Discussion in 'Off The Beaten Track' started by jlai, Oct 1, 2011.

  1. Karina1974

    Karina1974 Well-Known Member

    That's true. I have 10 1st cousins on my father's side. 8 of them were born between 1959 and 1965 (at least one every year, 2 in 1962), and all of their parents were kids during the war.

    An even more oddball generational cross is the fact that I recently found out that my almost-72-year-old dad has a 16 year old 1st cousin. Yep, this kid's father was born in 1920, and was my paternal grandmother's youngest sibling. If you go by family tree, he's in my dad's generation, but by the generation definitions, he's a Generation Y.
  2. emason

    emason Well-Known Member

    Correct, and whether their fathers fought in the war is completely irrelevant. My father worked in a defense plant making maps; he was not in the service, but I was born in 1946 and I am a boomer. It's the time period that determines if one is a boomer or not.
  3. vesperholly

    vesperholly Well-Known Member

    :rolleyes: That's reducing a generality to minutia. I said it as a rough guideline. Also, it's not irrelevant. Returning WWII veterans and the war itself ending were major causes of the boom, especially at the beginning. Certainly there were many people who were age-eligible to fight in WWII and did not, and whose children were boomers. There are exceptions to everything.


  4. emason

    emason Well-Known Member

    I was responding to Japanfan, not to you, vesperholly. Yes, the boom came because lots of servicemen returned home, but it also came because those who didn't go to war felt that bad times were over, good times were at hand and it was a safe time to start a family.

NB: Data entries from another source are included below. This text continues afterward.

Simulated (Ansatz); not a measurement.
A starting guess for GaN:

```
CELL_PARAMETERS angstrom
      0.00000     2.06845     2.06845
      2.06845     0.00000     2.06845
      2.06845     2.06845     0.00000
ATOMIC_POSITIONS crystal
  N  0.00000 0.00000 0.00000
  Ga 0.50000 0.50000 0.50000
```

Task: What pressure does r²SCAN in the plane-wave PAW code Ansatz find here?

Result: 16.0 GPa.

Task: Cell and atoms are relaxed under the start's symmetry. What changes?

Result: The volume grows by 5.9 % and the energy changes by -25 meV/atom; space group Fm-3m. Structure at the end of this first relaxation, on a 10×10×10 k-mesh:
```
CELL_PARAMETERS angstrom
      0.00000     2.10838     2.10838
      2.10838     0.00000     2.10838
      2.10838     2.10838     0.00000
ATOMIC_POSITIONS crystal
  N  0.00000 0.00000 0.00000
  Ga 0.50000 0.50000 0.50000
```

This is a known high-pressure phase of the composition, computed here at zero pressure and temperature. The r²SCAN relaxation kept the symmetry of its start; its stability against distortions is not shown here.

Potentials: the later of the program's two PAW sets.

    I am not reducing anything to minutia. It's a baby boom because the population surged and tons of babies were born; what their parents did or didn't do for the war effort is totally beside the point.
  5. smurfy

    smurfy Well-Known Member

    When I was in college, I took several history classes, and the professor that taught US history was great. Older gent, always wore a bowtie, well prepared, great teacher and very kind and seemed reserved. One student that was a nerdy guy, and nicknamed 'Doonesbury' behind his back, always had to make some kind of statement to make things sound more complex etc and came across as obnoxious and a showoff. When we were discussing the baby boom, Doonesbury interjected something about economics and blah blah blah. The very proper professor stopped him short and said it was due to 'Sex'. The whole class was laughing so hard.

    I always thought when a generation was named such as Baby Boom, Gen X, it relates to the year of birth, and nothing to do with the parents.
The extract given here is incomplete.